By Editorial Team / Mar 22, 2023
Image Credit: The Third Pole
World’s leading climate scientists who are part of The Intergovernmental Panel on Climate Change (IPCC), released the synthesis report giving a “final warning” on the climate crisis, as rising greenhouse gas emissions push the world to the brink of irrevocable damage that only swift and drastic action can avert. The report said exceeding 1.5°C warming limit would lead to irreversible impacts for glaciers, extreme heat stress in tropics, which will impact those who have been least responsible for global warming. India’s environment minister Bhupendra Yadav said the report for policymakers endorses India’s call for equity and climate justice.
Hundreds of scientists took eight years to compile thousands of pages, but boiled down to one message: act now, or it will be too late, the Guardian reported. The UN secretary general, António Guterres, said: “This report is a clarion call to massively fast-track climate efforts by every country and every sector and on every timeframe. Our world needs climate action on all fronts: everything, everywhere, all at once.”
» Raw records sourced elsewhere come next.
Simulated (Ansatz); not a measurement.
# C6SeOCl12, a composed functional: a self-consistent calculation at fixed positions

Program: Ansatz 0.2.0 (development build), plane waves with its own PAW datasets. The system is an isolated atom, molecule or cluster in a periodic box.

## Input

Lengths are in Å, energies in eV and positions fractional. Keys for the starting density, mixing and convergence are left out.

The fourth and final installment of the sixth assessment report (AR6) by the IPCC, the body of the world’s leading climate scientists, is the synthesis report, so called because it draws together the key findings of the preceding three main sections. Together, they make a comprehensive review of global knowledge of the climate. The next IPCC report won’t be released until about 2030. That means AR6 is effectively the last IPCC report while it is still feasible—only just—to stay within 1.5°C.
2015-2020: Deforestation in India second-highest in the world, says new study
Between 2015 and 2020, India lost the second-largest number of forests in the world, according to a new study, reported DTE. India lost 668,400 ha between 2015 and 2020, compared to 384,000 ha of forests between 1990 and 2000. With a difference of 284,400 ha in forestry loss between 1990 and 2020, India has seen the biggest increase in deforestation, the document read.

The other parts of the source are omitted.